90-degree heat--in Alaska
From the Independent:
August is meant to be a scorcher in Dallas but not in Fairbanks, where temperaturesyesterday were in the mid-80s Fahrenheit (high 20s Celsius). The weather has been clear and hot over almost all of Alaska for the past week, due to an intense high pressure dome that is reluctant to move on.
"This is for real; it is not a meteorological joke," said Ted Fathauer, who is the chief forecaster at the National Weather Service in Fairbanks. Over the past few days temperatures have topped 90F in some areas of the interior.
Scientists say this is more than just a string of freak summers. Between 1949 and 2003, the average annual air temperature in Alaska increased by 3.3 degrees Fahrenheit, with some areas in the state registering increases of almost twice that much, especially in the spring and the autumn.

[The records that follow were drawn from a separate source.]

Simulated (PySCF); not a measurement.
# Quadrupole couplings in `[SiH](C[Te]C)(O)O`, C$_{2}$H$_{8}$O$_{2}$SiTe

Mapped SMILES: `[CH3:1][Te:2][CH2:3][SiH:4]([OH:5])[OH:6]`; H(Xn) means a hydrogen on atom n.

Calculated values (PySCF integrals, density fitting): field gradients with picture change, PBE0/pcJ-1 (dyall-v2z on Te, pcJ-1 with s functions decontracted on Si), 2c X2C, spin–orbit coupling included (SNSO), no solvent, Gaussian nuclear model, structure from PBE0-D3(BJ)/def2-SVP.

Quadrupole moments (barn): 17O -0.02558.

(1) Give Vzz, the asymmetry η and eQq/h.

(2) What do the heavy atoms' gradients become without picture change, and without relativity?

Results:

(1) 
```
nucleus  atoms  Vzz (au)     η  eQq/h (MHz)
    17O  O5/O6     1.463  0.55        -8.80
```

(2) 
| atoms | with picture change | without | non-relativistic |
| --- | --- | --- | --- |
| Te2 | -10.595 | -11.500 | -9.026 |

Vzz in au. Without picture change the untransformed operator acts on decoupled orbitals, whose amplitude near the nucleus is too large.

There are serious ecological and engineering implications. The permafrost has until now provided stable ground on which trees can grow and roads, buildings and pipelines can be built. The first signs of it going mushy are large sinkholes, many of which are already visible this summer around Fairbanks.
"Our permafrost is still stable, even though it is very, very warm," Vladimir Romanovsky a geophysicist at the Geophysical Institute of the University of Alaska Fairbanks told the Alaska Daily News. "But the moment it starts to thaw, we will be able to say we are the warmest we have been the past 100,000 years."